Policy

Posted By on June 4, 2004 at 4:11 pm

I’ve often said that official policies are intended to substitute for rational thought. This is not to say that leader-generated policies are necessarily ridiculous, but when you let bureaucratic hacks and lawyers into the policy-making process, there is little or no check on their pettifogging micromanagement of the lives, behaviors and activities of the people subject to their dictates.
Am I wrong? Consider some of the policies that have issued forth from the HR department at your place of employment.
Consider also the ridiculous “zero-tolerance” policies so prevalent in public schools today. Were it not for an “official policy,” perhaps the people in charge in the following situations might have acted differently:

A sixth-grader gets suspended because of a science project. The project involved cutting an onion. He brought a kitchen knife to school. Bad sixth-grader.

or:

A third-grader has a brother serving in the Army in Afghanistan. The proud third-grader draws a picture of his brother. The drawing shows his brother with a gun. Suspended.

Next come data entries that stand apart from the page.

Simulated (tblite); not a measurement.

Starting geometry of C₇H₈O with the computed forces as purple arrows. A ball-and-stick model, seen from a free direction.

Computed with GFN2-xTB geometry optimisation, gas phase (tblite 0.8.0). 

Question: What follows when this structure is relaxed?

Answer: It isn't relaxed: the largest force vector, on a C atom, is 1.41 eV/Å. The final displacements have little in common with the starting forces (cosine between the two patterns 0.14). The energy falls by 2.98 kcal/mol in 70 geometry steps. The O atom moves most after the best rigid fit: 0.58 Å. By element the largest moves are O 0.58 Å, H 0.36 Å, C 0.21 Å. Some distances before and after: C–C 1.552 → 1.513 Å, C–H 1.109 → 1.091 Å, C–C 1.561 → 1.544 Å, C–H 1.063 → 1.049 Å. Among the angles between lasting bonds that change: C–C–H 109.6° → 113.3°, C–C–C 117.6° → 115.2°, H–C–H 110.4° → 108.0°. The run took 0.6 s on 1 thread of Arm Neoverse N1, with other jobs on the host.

(Examples lifted from today’s Neil Boortz column.)
These policies are ridiculous in the most literal sense of the word.
In certain cases, “well-meaning” bureaucrats came up with these policies after a few highly-publicized school shootings, as if laws against murder didn’t already exist. As if a law is going to stop someone intent on doing mischief or harm. As if a “policy” is going to scare miscreants into behaving.
Boortz approaches the problem from a different angle than I do – his concern is with the effect of these policies. He didn’t intend to address the root cause of the problem.
So why these policies? One word: lawsuits.
The Law used to be a (mostly) noble profession. In many respects, it remains so. I could point you to lawyers I know who maintain the highest ethical standards, and who provide valuable service, whether it is negotiating a contract or drawing up a will.
Sadly, too many lawyers these days look at the “Esquire” after their names as licenses to print money. Something should be done.
I burned my hand pretty badly the other day, but one thought never crossed my mind: who can I sue, and how much can I get?
Perhaps I need to have a zero-tolerance policy for charcoal and bourbon.